|"I'm a sentimental sap that's all...."|
I trust I'm not giving too much away by revealing that the answer to the question posed in the title of the book What Made the Crocodile Cry (subtitle: "101 Questions About the English Language") is that their tear ducts spew due to the enthusiasm with which they masticate. Ewww …
On a more savory note, "buccaneer" derives from the tradition of cooking wild oxen and boars on a "boucan" (barbecue) in the West Indies, a favorite hangout of pirates and other assorted swashbucklers.
|"Gone ashore for boar..."|
"Steal my thunder" comes from a theatrical device for creating same that was appropriated from its inventor, whereas "short shrift" describes a no-frills confession given to convicts on the way to execution.
Who knew that "serendipity" is often chosen as Britain's favorite word, behind "nincompoop" and "discombobulate"? And can you imagine the U.S. having such a survey? This loverly coinage came to us from Horace Walpole, who based it on a fairy tale called "The Three Princes of Serendip" in which the heroes make a series of accidental discoveries that prove fortuitous.

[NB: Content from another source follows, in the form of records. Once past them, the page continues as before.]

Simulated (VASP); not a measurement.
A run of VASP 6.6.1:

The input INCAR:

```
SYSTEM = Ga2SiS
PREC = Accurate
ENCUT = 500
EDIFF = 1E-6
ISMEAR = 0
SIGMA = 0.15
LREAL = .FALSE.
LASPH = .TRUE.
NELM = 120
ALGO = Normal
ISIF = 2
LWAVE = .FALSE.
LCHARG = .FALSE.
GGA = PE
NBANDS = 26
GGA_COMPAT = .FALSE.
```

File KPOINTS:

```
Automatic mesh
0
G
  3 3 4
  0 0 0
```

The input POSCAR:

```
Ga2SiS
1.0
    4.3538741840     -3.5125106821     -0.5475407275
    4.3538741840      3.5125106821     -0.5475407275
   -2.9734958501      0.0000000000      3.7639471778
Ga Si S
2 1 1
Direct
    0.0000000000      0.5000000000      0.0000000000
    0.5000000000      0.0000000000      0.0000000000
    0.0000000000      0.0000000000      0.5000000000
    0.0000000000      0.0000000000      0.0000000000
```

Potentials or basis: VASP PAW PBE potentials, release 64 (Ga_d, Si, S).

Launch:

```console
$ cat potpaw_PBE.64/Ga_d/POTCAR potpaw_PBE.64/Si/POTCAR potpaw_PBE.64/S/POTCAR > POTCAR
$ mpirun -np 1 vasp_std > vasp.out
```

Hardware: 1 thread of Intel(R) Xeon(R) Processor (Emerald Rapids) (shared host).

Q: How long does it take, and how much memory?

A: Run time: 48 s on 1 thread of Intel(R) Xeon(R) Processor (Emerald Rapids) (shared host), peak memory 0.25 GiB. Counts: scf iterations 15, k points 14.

For me, the picturesque term "skid row" always conjured up a scary scene in which the populace and their environs had slid down to the bottom of the social ladder. Turns out that's about right. Apparently, skids were used to propel logs down to lumber mills, and the phrase was applied to the cheap bars and other establishments that sprang up in the vicinity. Any favorite word origins you care to share?